There's also a notable difference in construction too, here's my spats laid out:
The ones in game don't have a seam in front, where as mine do. I tried to think of patterns that would let me have the front seamless but it's just not possible without some stretchy material, which leather(or canvas) is not. It would've just had a massive, ugly crease in front and not the small kind seen in-game. On a side note, all spats I saw on sale also have this seam.
I'll probably make some minor changes to them still, maybe water form the seams to make them straighter, cut the excess and do some weathering.
Edit: I test fitted the parts that I have on hand now. Shirt, pants, spats, shoes and helmet. Looks like a decent start in terms of the silhouette and pretty good concerning the jacket that I still have to make. I feared the waistline of the pants might be too low but looks like it'll work out.
Thank you! Yes, I think they'll look quite decent after they've received some wear and dirt. Not exactly sure what to do to make the wear look natural but I'm considering just wearing them for a few hikes to the woods and putting the spats though a water treatment, then try cleaning them out afterwards as best I can. I wouldn't want to use paints or dyes for the leather as it might look a bit off with my skills.
Some more progress with the gun:
A stressful part is now done as I've succesfully made the connecting rods that hold the side plates on the gun.
The end of the rods have an M3 threaded hole at the end where you can attach the other side plate.
It still requires fine tuning however. As you can see here, the side plates are not completely flush with the wood so they'll need some additional shaping yet.
All current parts assembled. Next up is the trigger and another connecting rod to fix the barrel in place.
It also functions as a wingnut to hold the barrel in place via a connecting rod. I had to deviate from the in game look of the trigger slightly by making a custom washer to go under the trigger, but I tried my best to make it visually fit the gun:
I was also thinking about weathering the spats with Mig pigments generally used in modelling since they have a variety of colors. Only thing I'm unsure of whether they stick to the leather well enough or not, even if I am using a pigment fixer. If anyone has info on this, let me know.
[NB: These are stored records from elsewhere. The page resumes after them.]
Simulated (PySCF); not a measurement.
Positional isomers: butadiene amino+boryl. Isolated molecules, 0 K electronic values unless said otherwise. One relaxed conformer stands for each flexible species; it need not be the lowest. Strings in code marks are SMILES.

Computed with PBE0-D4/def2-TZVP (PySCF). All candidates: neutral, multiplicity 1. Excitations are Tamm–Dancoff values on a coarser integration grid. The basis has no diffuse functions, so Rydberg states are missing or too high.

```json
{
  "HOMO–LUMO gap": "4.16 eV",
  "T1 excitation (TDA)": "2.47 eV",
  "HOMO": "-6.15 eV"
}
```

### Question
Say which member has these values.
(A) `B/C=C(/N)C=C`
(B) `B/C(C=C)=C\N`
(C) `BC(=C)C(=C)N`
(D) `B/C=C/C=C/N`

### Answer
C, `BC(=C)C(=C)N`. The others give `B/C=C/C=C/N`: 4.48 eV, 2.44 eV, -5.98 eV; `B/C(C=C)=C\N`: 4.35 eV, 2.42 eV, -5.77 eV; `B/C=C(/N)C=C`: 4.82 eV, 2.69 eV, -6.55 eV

I've begun work on the silver wire inlay for the handle of the gun. I simply drew the patterns on the wood with a pencil to start off with:
The tools I'll use for the job: a tiny hammer, wire cutter, a custom widening tool made from a screwdriver, a scalpel, some tweezers and a file.
The process is as follows: first cut the line with the scalpel to prevent cracking of the grain when using the widening tool, depth of cut may vary occording to wire thickness:
Next use the custom tool to very gently widen the initial cut to fit the desired wire by pressing down into the cut, corner first with a rolling motion. This allows for slight corrections in direction if the tool isn't hitting the first cut properly.
Next flatten the wire on a suitable surface and roughen the flat sides of the wire with a file. This wire is 0,7mm thickness, flattened to about 0,5mm.
Cut a suitable lenght of wire, file the ends flat and fit it into the cut. It should fit somewhat snug and stand straight up in the groove much like a nail.
After all this, hammer the wire into the wood, all the while checking that there is no sideways fumbling or bending of the wire. Here's where I ended up after about three hours of work:
After the whole patterns is done, water should be applied lightly on the wood to swell it, gripping the wire tightly in the process. Applying some heat with a hairdryer to dry the wet surface will improve the end result too. Then just use fine sandpaper to make all the wires flush with the wood.
This really gives you all new appreciation for jewelers and other fine craftspeople. Inlay takes a LOT of concentration and time with not a much room for error.
I once tested a cheat inlay where you pack the channel with metal powder (I used brass) and saturate it with super glue, after which you can sand and polish to a decently convincing finish. I haven't actually applied it to a project though.
Thanks Jacob! I hadn't considered or even heard about a method like that but it sounds like it could work just as well. I'm not sure how the superglue would affect to wood around it and what finish you could expect but there's certainly uses for it.
Took a while but I managed it:
I'd say it looks good enough from a distance, but when you view it closer up you can tell it wasn't made by a master craftsman:
Some lines aren't quite straight and there's wonky edges here and there not to mention the general asymmetry to the pattern... but that might just be me being too harsh about the standard of craftsmanship. Also, there's still the application of water and general clean up of the pattern to come which will make it look much cleaner yet. I can already see the finish line approaching for this piece of the costume so stay tuned!
Well, its been a while since I made an update but I'm finally able to continue this after moving to a new apartment.
I finished smoothing the visible wood surfaces of the gun including the silver inlay and it turned out quite well in my opinion. I also refined the shape of the octagonal bulb on the end of the handle to be more symmetrical and angular, although there is still some work to do there.
There's some small decorative nails to add still as well as the band around the handle just in front of the bulb. I plan to use silver plate for that since it's easy to work with and doesn't degrade easily when handled. Not as easily as regular steel anyway. It also works well with the silver inlay. Here's a picture comparing my test pieces for the final surface finish of the wood and steel to the current unfinished look:
The scrap steel piece has been blued using a cold blueing agent and the wood has been stained using a special walnut gun stock color to bring out the natural wood grain better. It will also accentuate the silver inlay well and really make it pop. The color is pretty close to the in- game model too. For the final piece I will also apply triple layer of finishing oil(test piece only had one) with an antique wax layer on top to really make to surface well protected and smooth, just like any other walnut gun stock. The blued metal parts will be all polished with steel wool to different degrees of blueing to match the look of the respective parts of the in- game gun.